Thursday, September 07, 2006
Fraser Island, Day 1
We spent the last couple of days up on Fraser Island, up off the coast a short drive from Noosa. We barely made it onto the island in the first place. We were jamming up there Tuesday afternoon, and the odds of us making the last ferry were looking very slim. So Catherine called ahead, threw on her best phone voice, and finally the lady at the other end said they'd hold the ferry five minutes for us. (Gawd, Dido is the all-time favorite singer in Aus). Well, five minutes had passed, and nearly ten, but Tim was still cruising at upwards of 150 kms/h to get us there, all of us holding on for dear life. We made it. Beautiful.
So we get out to the island, find our rooms (Catherine's been giving us the grand tour of Queensland's 5 star resorts), take a swim, have some drinks by the pool, stuff ourselves with wonderful food at the restaurant, and pass out for a good 12 hours.
The next morning we headed out in our rig for a tour of the island. Fraser Island is the largest sand island in the world. So, imagine if you will, if someone took a sand dune and a jungle, mixed the two well, and splattered the resulting mixture on a large canvas. That's Fraser Island. The roads are all sand tracks, in varying degrees of dryness, and are one way for the most part. When you come upon a vehicle coming at you, one or the other finds a sandy pullout so the other can pass. The whole island is a park, so the vegetation is largely undisturbed. We found Hoop Pines, Paperbarks, Scribbly Barks, all sorts of trees totally new to us.
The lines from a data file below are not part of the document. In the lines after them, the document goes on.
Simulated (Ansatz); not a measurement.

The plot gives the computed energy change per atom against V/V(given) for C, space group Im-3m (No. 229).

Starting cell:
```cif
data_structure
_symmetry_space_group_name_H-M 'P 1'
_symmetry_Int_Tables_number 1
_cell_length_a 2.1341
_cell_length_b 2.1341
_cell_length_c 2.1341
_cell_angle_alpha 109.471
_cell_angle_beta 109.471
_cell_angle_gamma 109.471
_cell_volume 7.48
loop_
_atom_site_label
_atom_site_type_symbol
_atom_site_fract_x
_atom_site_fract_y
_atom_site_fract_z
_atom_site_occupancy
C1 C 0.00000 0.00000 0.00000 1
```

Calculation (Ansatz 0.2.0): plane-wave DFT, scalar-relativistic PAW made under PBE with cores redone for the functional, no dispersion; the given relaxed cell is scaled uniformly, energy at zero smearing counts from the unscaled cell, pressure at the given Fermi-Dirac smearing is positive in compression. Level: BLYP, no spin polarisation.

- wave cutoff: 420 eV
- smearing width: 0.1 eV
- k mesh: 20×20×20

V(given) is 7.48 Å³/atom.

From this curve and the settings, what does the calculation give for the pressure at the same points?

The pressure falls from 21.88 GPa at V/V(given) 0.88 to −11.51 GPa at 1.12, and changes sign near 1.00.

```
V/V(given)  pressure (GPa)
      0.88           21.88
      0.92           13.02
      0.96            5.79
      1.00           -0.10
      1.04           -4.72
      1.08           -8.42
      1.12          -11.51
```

We went first to a beautiful lake called Lake McKenzie, which has the whitest sand imaginable, and has two shades of blue, one light and one very dark and deep.
I dove in, opened my eyes, and found myself at the edge of a steep drop into the darkest blue I've seen that could still be called blue. As I was swimming alone, I couldn't help but be freaked out by this, so I got back out onto the safe, visible white sand.
We left the crowd at McKenzie and headed for another lake, called Birrameen.
There were only a few folks there when we got there. We walked around through the plentiful reeds in the warm shallows for a bit, then decided it was time to head out to the coast and up the beach for lunch.
Eurong is a small town on the beach, and consists of a petrol station, a bakery, and a hotel. This was the sight that greeted us when we got there:
As described, the island is wholly sand, so the only way one can hope to get anywhere is in a 4 x 4.
We got some caffeine pumping in our blood, and headed down the road and straight onto the beach.
We went up to Happy Valley for lunch, and had to turn around directly afterward in order to get down the beach to a road that would take us back to the resort before high tide rendered the beach impassable.